Out of curiosity why do people need permission or help from their government for this? Is it related to life insurance? Or is it that in some cases people can not get to the hardware store for a mask, hose, some duct tape and a tank of nitrogen? Or is it a business thing meaning someone is trying to corner the market on those crazy expensive suicide pods?
I don't want to die. However, I can imagine many scenarios that are worse than death. In many of them I am too incapacitated to arrange my own painless suicide. Allowing third parties to help in these circumstances, with appropriate controls to ensure this freedom isn't abused, seems to me the least bad option.
> Or is it that in some cases people can not get to the hardware store for a painters face mask, the corresponding hose with the 40mm NATO connector, some duct tape and a tank of nitrogen?
Certainly part of it. Some people by the time they have no other hope are physically incapable of doing that.
Some people would rather not DIY such a consequential thing the same way they rather not brew their own antibiotics or do their own dentistry. Obviously in this case the “worst” which might happen is that they don’t die but suffer even more pain and indignities.

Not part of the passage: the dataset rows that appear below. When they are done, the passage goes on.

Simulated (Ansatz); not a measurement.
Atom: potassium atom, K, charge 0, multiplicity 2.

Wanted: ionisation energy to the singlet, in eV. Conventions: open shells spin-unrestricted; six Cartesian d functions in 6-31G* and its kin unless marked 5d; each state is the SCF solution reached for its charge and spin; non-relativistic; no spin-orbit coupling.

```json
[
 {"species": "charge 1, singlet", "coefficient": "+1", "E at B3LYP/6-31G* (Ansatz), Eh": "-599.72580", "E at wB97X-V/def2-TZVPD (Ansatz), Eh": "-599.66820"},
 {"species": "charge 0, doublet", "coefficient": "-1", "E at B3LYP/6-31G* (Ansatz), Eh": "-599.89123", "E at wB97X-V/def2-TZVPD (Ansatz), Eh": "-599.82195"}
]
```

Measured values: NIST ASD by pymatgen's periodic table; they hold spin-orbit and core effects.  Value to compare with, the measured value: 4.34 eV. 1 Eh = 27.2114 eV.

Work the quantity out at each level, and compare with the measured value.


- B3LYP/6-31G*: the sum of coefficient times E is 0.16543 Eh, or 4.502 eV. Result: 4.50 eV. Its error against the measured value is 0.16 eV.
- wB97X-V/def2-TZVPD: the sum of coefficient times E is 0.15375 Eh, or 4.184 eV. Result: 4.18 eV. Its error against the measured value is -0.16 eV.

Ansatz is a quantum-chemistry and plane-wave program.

It is also the legal risk for those who remain. Every time someoen DIYs their end as you write it there is a police investigation. (As there should be, to make sure that there were no trickery around the death.) Depending on how things go your loved ones might get arrested and thrown into prison (if the system believes they killed you, or even if something they did or accused of doing is deemed to have “assisted” you). Similarly they might not be able to inherit after you if they were deemed to have assisted in your suicide. And that can be some
small thing, like your partner driving you to the hardware store, or paying for the purchase, or helping you tighten a NATO connector. Now they lost you, they might have lost their home and they might be looking down the barrel of a risky legal case with years of prison as a possibility. That is not something anybody would wish on their loved ones.
All of that makes sense. I guess if I were in that situation I would make a video explaining what I was going to do, then another one showing me setting it all up, send that to my attorney and local law enforcement chief since they are slow to read emails and then park myself outside the mortuary with a letter and copy of the video pinned to my clothes and a final video of me doing the deed to remove any ambiguity. Oh, and a receipt for all the gear.
Hmm. I’m feeling a bit worried about discussing this topic in this much detail. I’m sure it is just pure intelectual curriosity for you but many reads this forum. If someone is thinking about any of this beyond a thought experiment please reach out to someone. I know the going can be incredibly hard sometimes but things can change with time.
I guess what you describe above sounds sensible. There are two practical problems with it.
One is that you are, by all evidence of your comment, an individual with above average inteligence and planning ability. I have a suspicion if we leave you on a deserted island in a few years you might be halfway on your way to your own iron age. Unfortunately not everyone who is smithen by devastating chronic suffering is as lucky as you are in that department. The rules of the society has to work for everyone, not just the smart ones. For each and everyone who thinks through what you did there are hundreds and hundreds who can’t and won’t.
Then the other problem, society wise, is that typically by the point someone reaches the end of the road and their illness is deemed incurrabble they are not well. Long illness weakened them, maybe they are paralysed, or blinded. What you describe is hard, but even harder if one does not have all their physical faculties. And that is very sad, but unfortunately that is the main case legislation like this aims at.
At least that is how I think about when i think about the purposes of such law.
That makes sense. If that is the case it creates yet another question for me. If someone sends for a driver to go shop and pick up the aforementioned items are they culpable?
> If someone sends for a driver to go shop and pick up the aforementioned items are they culpable?
That greatly depends on the jurisdiction. In general though the issue here is that you don't want to die by shooting yourself, but you want to die by taking a pill. And the issue really is that nobody is going to sell this stuff to you unless they know they cannot be charged for it.
Assisted suicide is legal in Austria for a few years and the main thing that it has changed is the availability of humane ways of dying.